Just my $0.02, but I think you really ought to push back to have
whoever's creating the files upstream do it in one of the manners I
described. This way will be way too error prone. I mean, think about
it: with your current set up you not only can't reliably know if the
creator is finished writing to a file, but you also can't know if even
if they are finished whether the file write was completed successfully.
The creator could have aborted the file write in the middle - either
purposely or inadvertently - and you'll be trying to process an
incomplete file.
You really need to employ *some* method to reliably determine when a
file is successfully uploaded, or you're going to wind up with a very
buggy system.
DR
On 08/17/2011 01:41 PM, Adam Shook wrote:
Sadly, I don't have control over naming the files. They are being ingested in
HDFS by powers out of my control. I'll mess around with the modification times
and see if I can get a good solution. If anyone knows of a way that seems less
hackish, I am all ears.
Thanks, Adam
-----Original Message-----
From: David Rosenstrauch [mailto:dar...@darose.net]

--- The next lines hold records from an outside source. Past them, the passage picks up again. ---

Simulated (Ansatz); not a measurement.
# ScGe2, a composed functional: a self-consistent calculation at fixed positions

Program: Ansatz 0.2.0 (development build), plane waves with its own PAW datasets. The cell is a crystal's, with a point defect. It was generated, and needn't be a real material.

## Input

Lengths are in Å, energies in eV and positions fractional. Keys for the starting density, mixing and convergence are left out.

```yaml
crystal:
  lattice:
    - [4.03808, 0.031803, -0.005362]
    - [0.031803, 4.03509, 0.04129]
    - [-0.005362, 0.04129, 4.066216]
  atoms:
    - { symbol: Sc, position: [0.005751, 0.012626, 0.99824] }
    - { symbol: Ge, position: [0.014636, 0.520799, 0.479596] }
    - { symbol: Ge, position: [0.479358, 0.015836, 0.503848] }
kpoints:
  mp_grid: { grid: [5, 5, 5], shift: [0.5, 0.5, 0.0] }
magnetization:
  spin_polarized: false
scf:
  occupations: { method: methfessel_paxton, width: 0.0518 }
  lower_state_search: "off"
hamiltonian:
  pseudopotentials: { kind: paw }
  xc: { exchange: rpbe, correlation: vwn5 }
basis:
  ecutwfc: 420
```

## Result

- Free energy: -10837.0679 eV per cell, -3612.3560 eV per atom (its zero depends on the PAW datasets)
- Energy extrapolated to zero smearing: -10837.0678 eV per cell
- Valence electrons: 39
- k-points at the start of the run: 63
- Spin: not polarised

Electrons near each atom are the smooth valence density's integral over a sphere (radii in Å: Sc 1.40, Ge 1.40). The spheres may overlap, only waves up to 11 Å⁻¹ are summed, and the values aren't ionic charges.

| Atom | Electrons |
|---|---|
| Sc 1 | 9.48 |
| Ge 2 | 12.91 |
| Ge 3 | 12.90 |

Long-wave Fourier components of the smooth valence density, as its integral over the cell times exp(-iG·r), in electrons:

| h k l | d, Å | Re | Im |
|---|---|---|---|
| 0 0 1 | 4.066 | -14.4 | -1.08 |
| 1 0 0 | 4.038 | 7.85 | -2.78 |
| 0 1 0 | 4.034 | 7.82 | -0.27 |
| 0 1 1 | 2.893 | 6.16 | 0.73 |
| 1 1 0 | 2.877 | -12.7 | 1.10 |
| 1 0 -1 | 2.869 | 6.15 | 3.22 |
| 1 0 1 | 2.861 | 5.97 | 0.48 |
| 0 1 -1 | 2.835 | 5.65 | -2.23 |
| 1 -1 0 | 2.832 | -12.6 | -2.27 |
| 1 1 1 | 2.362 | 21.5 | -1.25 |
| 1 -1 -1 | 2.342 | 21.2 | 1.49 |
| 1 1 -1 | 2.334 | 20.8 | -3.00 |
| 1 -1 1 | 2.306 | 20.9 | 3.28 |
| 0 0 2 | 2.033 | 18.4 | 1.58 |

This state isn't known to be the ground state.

Sent: Wednesday, August 17, 2011 1:22 PM
To: hdfs-user@hadoop.apache.org
Subject: Re: HDFS File being written
On 08/17/2011 12:57 PM, Adam Shook wrote:
Hello All,
Is there any clean way to tell from the API (v0.20.2) that a file in HDFS is
currently being written to? I've seen some exceptions before related to it,
but I was hoping there is a clean way and Google isn't turning anything up for
me.
Thanks!
-- Adam
You might be able to do it to some extent using
FileStatus.getModificationTime()
(http://hadoop.apache.org/common/docs/current/api/org/apache/hadoop/fs/FileStatus.html#getModificationTime()),
but this would really be a hack, IMO, and not something you should rely on.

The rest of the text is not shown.